Lessons learned in making water-tight, stable and buoyant GPS tracker casings from the process

  1. Best GPS housing structure can be achieved using the following process:
    • use a heavy plastic water bottle (1 litre is a good size) with a wide rim,
    • put in a solid heavy base without air gaps or air bubbles e.g. Play-Doh or modelling clay – approx. half of a 1 litre water bottle,
    • put foam on top of the Play-Doh,
    • put silica or sand on top of the foam,
    • put another piece of foam on top of the silica or sand
    • add the tracker
    • add in a note for anyone who finds it to email you with the location of where they found it (see Fig. 5 for possible signage to add as a laminated sheet)
    • screw the lid on tight
    • seal with silicone sealant
    • securely attach a ‘skirt’
    • throw into a sargassum raft – if possible throwing handfuls of sargassum onto the chicken wire, or ideally wrapping some sargassum around the casing
  2. Home-made casings are relatively easy to make, low cost and require low skill and effort.
  3. If silica is not available – use sand.
  4. A heavy base is required – long lasting home-made Play-Doh works very well (see recipe here: Squeeze the plat-doh into the bottom of the container to avoid any air bubbles. Try and flatten it as much as possible, to ensure stability.
  5. The container with all attachments should weigh around 1000g (for density a few % less than that of seawater)
  6. The chicken wire should be wrapped on in two layers, and held in place with cable ties and sealed around the neck with silicone sealant.
Fig. 5: A possible label to be laminated and attached to the outside of the casing, and/or printed, folded and included inside the casing.

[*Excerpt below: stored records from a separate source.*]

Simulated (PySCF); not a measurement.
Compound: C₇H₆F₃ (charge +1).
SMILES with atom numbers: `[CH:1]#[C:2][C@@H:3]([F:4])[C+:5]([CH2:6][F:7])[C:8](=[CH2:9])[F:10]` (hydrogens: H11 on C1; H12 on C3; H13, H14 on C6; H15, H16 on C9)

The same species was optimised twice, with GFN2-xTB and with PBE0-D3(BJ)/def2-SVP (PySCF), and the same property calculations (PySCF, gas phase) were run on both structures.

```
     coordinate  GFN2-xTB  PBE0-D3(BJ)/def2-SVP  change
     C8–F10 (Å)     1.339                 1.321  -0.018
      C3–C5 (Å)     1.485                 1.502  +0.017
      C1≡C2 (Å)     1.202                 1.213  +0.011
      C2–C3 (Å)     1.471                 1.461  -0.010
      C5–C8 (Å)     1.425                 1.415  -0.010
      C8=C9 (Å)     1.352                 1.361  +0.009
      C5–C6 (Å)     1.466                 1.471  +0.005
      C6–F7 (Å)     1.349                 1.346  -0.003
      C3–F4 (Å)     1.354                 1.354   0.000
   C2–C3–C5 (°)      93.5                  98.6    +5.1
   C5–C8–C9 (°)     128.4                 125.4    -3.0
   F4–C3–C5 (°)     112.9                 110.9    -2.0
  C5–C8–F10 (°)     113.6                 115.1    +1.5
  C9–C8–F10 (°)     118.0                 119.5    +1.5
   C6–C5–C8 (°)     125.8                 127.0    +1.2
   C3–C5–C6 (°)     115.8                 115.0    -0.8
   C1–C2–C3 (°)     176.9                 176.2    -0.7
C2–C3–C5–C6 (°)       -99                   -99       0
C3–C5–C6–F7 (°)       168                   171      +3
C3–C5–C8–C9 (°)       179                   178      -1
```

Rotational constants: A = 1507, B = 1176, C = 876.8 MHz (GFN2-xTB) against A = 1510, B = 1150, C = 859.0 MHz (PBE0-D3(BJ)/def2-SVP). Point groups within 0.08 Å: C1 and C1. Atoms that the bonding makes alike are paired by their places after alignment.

Ingredients for a home-made casing for GPS tracker housing for deployment on sargassum rafts (Fig.6):

1 x GPS tracker

1 x Hard plastic drinking water bottles with a wide mouth (at least 6cm diameter)

1 piece of packing foam (or foam beads, or bubble wrap) approx. 24cm x 24cm

500g silica beads / sand could use used instead

500g Play-Doh (find recipe here:, modelling clay, or plasticine

Small amount of silicone sealant

Chicken wire ‘skirt’ diameter around 40 cm, fitted around neck of bottle, secured with a cable tie

Fig. 6: GPS tracker in casing, with skirt and tether, after testing in a local seaweed mat.